Once you have studied this, and found out that is true, join with all American people in furthering FREEDOM, and maintaining the only centralized government that makes any sense at all, - DE-CENTRALIZATION.
 

Comment by Dennis Treybil
Entered on:

The movie "Ghandi" was so long they had an intermission in the theatres and on cable when it was shown way back when.

Not long after I saw it in the theatre, I heard a talk from an Eastern Indian who was in India during Ghandi's latter days and who was old enough at the time to appreciate what was going on.

The single point I recall from his talk was Ghandi's three-pronged plan to free India from England.  He presented this three-pronged plan nearly everywhere he went.  He is a list of the three prongs:

De-centralize

De-centralize

De-centralize

Even Ghandi's practice of spinning his own thread was an exercise in self-reliance.  This was turned into something quasi-sexual with Candace Bergen by the way she responded.  At least, it came across the screen that way to me.

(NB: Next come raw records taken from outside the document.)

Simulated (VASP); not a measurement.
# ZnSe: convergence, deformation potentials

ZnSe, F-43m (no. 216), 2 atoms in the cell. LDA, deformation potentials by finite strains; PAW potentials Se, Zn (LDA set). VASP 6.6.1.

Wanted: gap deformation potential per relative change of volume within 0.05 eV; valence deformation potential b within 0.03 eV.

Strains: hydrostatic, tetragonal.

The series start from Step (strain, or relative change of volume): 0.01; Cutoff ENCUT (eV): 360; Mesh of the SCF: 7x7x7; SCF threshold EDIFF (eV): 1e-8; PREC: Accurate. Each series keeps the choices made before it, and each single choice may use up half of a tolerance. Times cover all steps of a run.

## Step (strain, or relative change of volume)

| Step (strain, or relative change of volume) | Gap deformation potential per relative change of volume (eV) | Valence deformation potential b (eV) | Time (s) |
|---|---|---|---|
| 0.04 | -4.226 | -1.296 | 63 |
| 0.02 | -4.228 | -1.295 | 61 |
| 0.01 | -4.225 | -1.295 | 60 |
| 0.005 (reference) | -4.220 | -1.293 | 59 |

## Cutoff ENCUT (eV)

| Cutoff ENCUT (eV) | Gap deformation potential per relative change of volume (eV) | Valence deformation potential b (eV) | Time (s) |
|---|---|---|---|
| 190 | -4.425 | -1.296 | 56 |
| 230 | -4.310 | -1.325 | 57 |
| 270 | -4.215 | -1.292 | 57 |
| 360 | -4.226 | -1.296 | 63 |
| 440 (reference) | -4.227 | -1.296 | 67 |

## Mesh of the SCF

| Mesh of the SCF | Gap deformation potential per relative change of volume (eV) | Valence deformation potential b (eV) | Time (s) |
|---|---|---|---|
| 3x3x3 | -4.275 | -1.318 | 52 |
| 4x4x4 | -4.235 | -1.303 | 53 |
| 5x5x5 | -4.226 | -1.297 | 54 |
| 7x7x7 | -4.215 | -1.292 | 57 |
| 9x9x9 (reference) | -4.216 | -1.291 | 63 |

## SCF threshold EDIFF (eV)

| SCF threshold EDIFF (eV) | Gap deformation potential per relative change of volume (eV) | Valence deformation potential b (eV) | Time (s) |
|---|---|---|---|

How many seconds does it take to recite the words, "De-centralize, de-centralize, decentralize"?  And in a movie that was so long it required an intermission both in theatres and on cable, how many times was Ghandi depicted saying it?

I don't recall even one time.  (It's entirely possible I missed it if it was said in the movie.  The Indian speaker I heard also said it was not made part of the movie.  He was amazed by this in 1983.)

Since 1983, the moves by TPTB to totally centralize power, both in the USA and worldwide, may help explain this "oversight".